Add a Resource Monitor in Overload Manager that Tracks Memory PSI

ryansmick commented 1 month ago

Title: Add a Resource Monitor in Overload Manager that Tracks Memory PSI

Description: I’m currently using Envoy as part of Istio, and we are attempting to use Overload Manager to prevent envoy from using too much memory which could result in having the istio-proxy container OOM killed.

The method we’re currently evaluating is to track memory via the fixed_heap monitor, and take appropriate action to slow memory growth based on the pressure reported by that monitor. As istio-proxy runs with multiple processes inside it, it can be difficult to determine the correct value at which to set the max heap size. If we set it too low, we leave resources on the table and prematurely throttle. Worse, if we set it too high, we risk envoy and the container being OOM killed before our throttling kicks in at all.

Linux has a feature called Pressure Stall Information (or “PSI” for short) that quantifies overcommitted resources (including CPU, memory, and I/O) in terms of how long processes are stalled waiting for those resources. This PSI, as you can see, is also available per cgroup in cgroup v2. Having a resource monitor that tracks this memory pressure would allow us to dynamically understand when we’re approaching a memory threshold for the container rather than setting static thresholds and hoping they’re correct.

I understand adding a new resource monitor, especially one that has dependencies on something as specific as cgroup v2, will likely require discussion, even before design and implementation, so I wanted to open this issue to begin that discussion of whether the community would be open to adding this as a resource monitor in Envoy.
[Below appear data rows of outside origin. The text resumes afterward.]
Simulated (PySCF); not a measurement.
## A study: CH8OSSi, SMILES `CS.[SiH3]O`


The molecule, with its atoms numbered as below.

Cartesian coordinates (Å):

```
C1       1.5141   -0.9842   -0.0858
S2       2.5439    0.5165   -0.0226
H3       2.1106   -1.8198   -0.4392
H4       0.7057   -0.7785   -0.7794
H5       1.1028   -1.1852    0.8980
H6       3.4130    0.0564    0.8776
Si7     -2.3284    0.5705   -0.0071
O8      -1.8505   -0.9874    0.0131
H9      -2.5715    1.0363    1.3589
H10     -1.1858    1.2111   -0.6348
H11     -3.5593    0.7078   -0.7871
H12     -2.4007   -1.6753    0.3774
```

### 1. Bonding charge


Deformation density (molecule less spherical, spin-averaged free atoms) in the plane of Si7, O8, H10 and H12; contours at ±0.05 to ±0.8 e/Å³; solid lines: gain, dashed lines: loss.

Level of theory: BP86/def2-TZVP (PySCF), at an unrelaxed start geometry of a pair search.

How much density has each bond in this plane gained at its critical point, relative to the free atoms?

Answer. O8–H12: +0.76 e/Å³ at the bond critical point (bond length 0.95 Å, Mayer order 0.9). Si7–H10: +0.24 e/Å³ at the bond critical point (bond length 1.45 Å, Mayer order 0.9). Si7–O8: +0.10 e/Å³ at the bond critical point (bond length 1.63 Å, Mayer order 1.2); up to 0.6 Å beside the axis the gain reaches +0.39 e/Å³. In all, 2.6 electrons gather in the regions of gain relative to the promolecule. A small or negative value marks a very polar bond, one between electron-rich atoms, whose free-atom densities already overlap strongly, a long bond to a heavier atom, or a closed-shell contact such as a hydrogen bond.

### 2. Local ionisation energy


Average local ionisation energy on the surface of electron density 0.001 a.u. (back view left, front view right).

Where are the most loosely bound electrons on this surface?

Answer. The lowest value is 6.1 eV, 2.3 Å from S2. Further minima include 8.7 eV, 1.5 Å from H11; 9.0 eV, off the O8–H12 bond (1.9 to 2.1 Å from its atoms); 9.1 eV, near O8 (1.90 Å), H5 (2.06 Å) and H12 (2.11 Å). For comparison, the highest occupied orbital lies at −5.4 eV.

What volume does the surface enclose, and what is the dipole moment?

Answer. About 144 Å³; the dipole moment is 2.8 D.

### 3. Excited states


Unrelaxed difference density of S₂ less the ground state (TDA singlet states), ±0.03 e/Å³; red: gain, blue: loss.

tyxia commented 1 month ago

add @nezdolik and @KBaichoo , as domain/code owner

nezdolik commented 1 month ago

This sounds like a useful feature (which will not be available for Osx users). What would be the reasonable action for Envoy process/new resource monitor if another process within container/VM is consuming too much memory? When using this PSI stat one cannot deduce which exact process is causing memory stall for other processes, correct? Also, please get familiar with our extension policy: https://github.com/envoyproxy/envoy/blob/main/EXTENSION_POLICY.md#adding-new-extensions

ryansmick commented 1 month ago

Correct, the PSI stats don't distinguish between processes, so you don't know which process is stalled or which process is causing the stall. But with that said, I think in a lot of cases where resources are shared, which process is causing the stall is open to interpretation. It depends on how much memory you expect each process to be using.

Personally, in our use-case envoy is the main driver of memory growth, and specifically upstream and downstream connections. The other process in the cgroup uses a relatively static amount of memory. So we would set our overload actions to limit envoys memory growth, perhaps using stop_accepting_connections or a similar action. That way, we could continue to accept requests on the connections we do have, while limiting new connections in an attempt to prevent envoy from being OOM killed.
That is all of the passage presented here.